Federal courts in the United States hear over 50,000 appeals a year and state courts hear approximately 300,000. Over 250,000 of these appeals are duds. Certainly a great amount of resources are wasted in these losing appeals, many of which likely had little chance of success.
Professor Steven Shavell suggests that appellants should be provided with an additional method of appeal, as a way of alleviating these wasted costs in his paper “On the Design of the Appeals Process: The Optimal Use of Discretionary Review versus Direct Appeal”. Instead of being required to spend a large sum of money to prepare a full appeal, appellants should have the option to seek a less expensive form of discretionary review.
Most appeals systems require direct appeal while some supreme courts use discretionary review, like the Supreme Court’s petition for certiorari. It is hard to fundamentally reform these appellate systems in most countries because there are constitutional rights to appeal. Instead of changing the appeals system, Shavell proposes that appellants be given a choice: Pursue a costly full appeal, or get a cheaper, quick look at the case via discretionary review.

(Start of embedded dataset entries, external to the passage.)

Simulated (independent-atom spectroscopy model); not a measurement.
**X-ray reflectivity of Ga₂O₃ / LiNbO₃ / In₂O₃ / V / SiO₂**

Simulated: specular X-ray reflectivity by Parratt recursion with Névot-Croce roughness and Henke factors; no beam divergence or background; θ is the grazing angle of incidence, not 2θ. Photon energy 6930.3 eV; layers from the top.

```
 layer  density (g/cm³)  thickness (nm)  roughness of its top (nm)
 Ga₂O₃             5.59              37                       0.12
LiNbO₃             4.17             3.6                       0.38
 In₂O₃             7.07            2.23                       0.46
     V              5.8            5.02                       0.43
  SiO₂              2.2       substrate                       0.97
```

The benefit of such a system is that appellate judges have valuable information about how they will decide the case that appellants do not possess. The appellate judges can reveal that information to the appellants at a quick and relatively cheap discretionary review stage. This relieves the appellants of the wasted cost of preparing a thorough appeal when it has little chance of succeeding. It may also have other benefits like clarifying the issues on appeal. On the flip side, discretionary review may create needless costs if the chance of reversal is high. When reversal is almost a sure thing, there is no need for the intermediate step of direct appeal.
Shavell’s model affirms these intuitions, showing that there may be a range of probabilities under which discretionary review is efficient. If the probability of reversal is low (as estimated by the appellant), both discretionary review and direct appeal are wasteful and inefficient. In some middle ground of probability, discretionary review would be more efficient than direct appeal. And if the likelihood of reversal is high, direct appeal is more efficient than discretionary review. By giving the appellant an additional option—discretionary review—that is more efficient in some cases, the appeals system can be made more efficient.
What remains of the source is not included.